Across Europe, green steel produced in electric-arc furnaces (EAFs), with Scope 1, Scope 2 and upstream Scope 3 greenhouse gas emissions below 0.8 tonnes of CO2 per 1 tonne of steel, was offered at premiums of €200-300 ($207-311) per tonne during the assessment week.
Bids for such material were reported at €80-150 per tonne. However, several sources pointed out that mills were firmly insisting on prices above €150 per tonne for such specs, considering the costs of production.
“To produce green steel, we have to buy green energy, pay for environmental declarations,” a mill source said. “What’s the point of selling it [green steel] below cost?”
Transactions for such material were reported at €150-170 per tonne over the past seven days.
One large-size deal was also reported within the range of €150-170 per tonne for April-shipment material.
As a result, the green steel premium for flat steel in Europe was stable, with Fastmarkets’ weekly assessment of the green steel domestic, flat-rolled, differential to HRC index, exw Northern Europe set at €150-170 per tonne on Thursday, narrowing upward from €100-170 per tonne a week earlier.
Even though overall traded volumes for green steel were low across Europe, sources pointed out that there was a positive tendency over the past two years.
“In 2021-2022, traded volumes [for green steel] were zero or close to zero. Now we have a market — small, but evolving rapidly,” a buyer in Northern Europe said.
Besides, demand for green steel remained highly regionalized across Europe, with Nordic countries leading the race, sources said.
“In Norway, Denmark and Sweden, there are state-funded projects requiring green steel procurement. Not mass-balanced, but real physically produced green steel,” a second buyer source in Europe said. “At the same time, in Southern and Central Europe, interest in green steel is very low,” they added.
Sources said that, in addition to the high premiums, the lack of public projects across Europe — projects that could insist on green steel procurement — and the lack of stimulus measures to encourage “going green” were limiting demand for green steel.
“Buying steel with reduced carbon content is great for the environment — it’s a step in the right direction. It’s just not affordable when many companies are fighting for survival in a tough market,” a third buyer source told Fastmarkets.

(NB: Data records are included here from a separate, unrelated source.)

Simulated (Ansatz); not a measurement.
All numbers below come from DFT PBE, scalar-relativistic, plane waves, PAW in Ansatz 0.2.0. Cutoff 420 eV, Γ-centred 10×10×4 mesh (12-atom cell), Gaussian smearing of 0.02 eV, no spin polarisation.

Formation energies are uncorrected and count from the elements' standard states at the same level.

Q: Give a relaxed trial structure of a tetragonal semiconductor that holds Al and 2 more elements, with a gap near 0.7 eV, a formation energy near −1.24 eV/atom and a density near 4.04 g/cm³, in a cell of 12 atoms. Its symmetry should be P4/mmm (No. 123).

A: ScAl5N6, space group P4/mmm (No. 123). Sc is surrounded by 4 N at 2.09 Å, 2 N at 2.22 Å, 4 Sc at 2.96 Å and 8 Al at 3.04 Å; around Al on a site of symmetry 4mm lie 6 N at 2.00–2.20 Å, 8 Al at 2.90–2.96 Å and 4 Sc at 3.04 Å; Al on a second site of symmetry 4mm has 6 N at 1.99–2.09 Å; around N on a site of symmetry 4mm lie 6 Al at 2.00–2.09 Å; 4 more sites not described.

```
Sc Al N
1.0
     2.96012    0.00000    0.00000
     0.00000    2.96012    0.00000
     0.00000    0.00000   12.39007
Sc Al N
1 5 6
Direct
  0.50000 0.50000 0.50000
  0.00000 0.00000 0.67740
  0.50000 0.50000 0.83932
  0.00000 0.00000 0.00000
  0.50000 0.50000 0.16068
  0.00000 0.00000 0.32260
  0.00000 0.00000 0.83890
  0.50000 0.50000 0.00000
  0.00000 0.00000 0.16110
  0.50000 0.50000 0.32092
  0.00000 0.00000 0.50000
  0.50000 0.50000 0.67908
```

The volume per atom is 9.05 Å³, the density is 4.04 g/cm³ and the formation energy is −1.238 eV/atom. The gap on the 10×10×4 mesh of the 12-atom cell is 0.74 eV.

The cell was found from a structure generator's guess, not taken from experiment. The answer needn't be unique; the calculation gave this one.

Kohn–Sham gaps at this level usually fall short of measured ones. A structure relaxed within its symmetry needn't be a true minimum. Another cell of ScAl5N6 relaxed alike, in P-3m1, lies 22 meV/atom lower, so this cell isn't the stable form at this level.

Despite the looming challenges, however, European steelmakers were committed to the green steel transition and expected the market for green steel to grow exponentially in the upcoming years, supported by regulations.
“It’s a very small market so far, but with big potential. We have already seen an exponential rise in booked volumes [of green steel] year on year, and these volumes are only set to grow in the future, supported by the EU’s decarbonization plans,” a second mill source said.